Science, asked by tina4481, 1 year ago

Difference between switched reluctance motor and synchronous reluctance motor in points

Answers

Answered by sreeharshitha13
0

1. PMSM

Permanent Magnet Synchronous Machines (PMSM) have of course permanent magnets in their rotor. They are compact, powerful and offer excellent dynamic response. Permanent magnets are expensive and with abuse (overheating or overcurrent) can be partially demagnetized. As we will see later pure PMSM machines are uncommon.

2. SynRM

Synchronous Reluctance Machines (SynRM) have a rotor made of layers of magnetically soft material. These ferromagnetic layers orient along the stator magnetic field and follow it as it rotates.

(illustration by ABB)

SynRM have a cost advantage as they do not need expensive rare earth elements. They tolerate abuse well, as there are no magnets to overheat and demagnetize. Certain designs can also offer advantages at higher speeds (no field weakening). They generally have lower starting torque and poorer power to weight ratio than PMSM. Some sources claim SynRM are more nonlinear and harder to control.

SynRM also successfully compete with induction motors for variable speed fan and pump drives (lower size, lower losses especially at partial load and cooler rotor resulting in longer bearing life).

3. Best of both worlds

The so called internal magnet (IPM) or burried magnet motors combine both permanent magnet and reluctance torque in one machine. This offers significant flexibility in the motor design. This is the type used in many electric/hybrid cars.

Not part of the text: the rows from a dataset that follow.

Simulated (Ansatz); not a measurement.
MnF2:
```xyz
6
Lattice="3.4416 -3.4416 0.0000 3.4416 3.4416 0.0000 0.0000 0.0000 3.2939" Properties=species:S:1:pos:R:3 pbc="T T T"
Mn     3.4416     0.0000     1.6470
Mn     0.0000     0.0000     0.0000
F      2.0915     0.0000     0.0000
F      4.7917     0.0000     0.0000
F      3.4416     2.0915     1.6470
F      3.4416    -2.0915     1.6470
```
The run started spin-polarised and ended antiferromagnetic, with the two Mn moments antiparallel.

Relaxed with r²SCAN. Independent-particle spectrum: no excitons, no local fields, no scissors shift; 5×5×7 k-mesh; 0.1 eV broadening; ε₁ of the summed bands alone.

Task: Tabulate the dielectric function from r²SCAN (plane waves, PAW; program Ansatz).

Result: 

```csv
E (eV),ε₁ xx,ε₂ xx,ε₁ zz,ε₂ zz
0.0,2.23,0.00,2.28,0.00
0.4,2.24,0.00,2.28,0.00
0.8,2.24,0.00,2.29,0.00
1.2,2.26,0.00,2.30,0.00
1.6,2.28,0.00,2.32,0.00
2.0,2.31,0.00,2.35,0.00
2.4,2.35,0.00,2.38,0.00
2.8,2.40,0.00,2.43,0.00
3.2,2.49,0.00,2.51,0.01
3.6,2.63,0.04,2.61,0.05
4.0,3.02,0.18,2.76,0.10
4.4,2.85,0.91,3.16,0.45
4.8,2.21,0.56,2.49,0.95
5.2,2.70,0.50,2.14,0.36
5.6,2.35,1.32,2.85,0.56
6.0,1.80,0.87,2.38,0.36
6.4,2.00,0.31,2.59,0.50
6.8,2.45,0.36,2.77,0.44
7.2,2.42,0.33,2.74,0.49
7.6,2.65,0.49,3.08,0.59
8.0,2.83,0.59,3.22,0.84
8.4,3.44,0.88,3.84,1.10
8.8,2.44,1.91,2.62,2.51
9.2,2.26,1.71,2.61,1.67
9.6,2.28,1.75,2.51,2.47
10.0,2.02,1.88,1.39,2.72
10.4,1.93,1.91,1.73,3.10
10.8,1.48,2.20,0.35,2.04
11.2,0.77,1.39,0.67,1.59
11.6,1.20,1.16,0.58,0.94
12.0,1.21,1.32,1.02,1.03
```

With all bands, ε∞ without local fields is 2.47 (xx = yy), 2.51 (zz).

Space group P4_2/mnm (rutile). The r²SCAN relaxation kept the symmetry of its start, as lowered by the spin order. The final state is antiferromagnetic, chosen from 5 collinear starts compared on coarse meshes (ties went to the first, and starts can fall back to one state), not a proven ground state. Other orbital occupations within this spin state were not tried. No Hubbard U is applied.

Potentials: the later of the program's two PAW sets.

Another hybrid design is the Permanent Magnet-Assisted Synchronous Reluctance Motor (PMa-SynRM).

Answered by kalamadhu366
15

The basic differences between switched (SRM) and synchronous (SynRM) reluctance machines were covered: SRMs can be noisy and hard to supply. SRMs have robust rotors. The number of rotor poles is closely tied to the number of stator teeth in an SRM.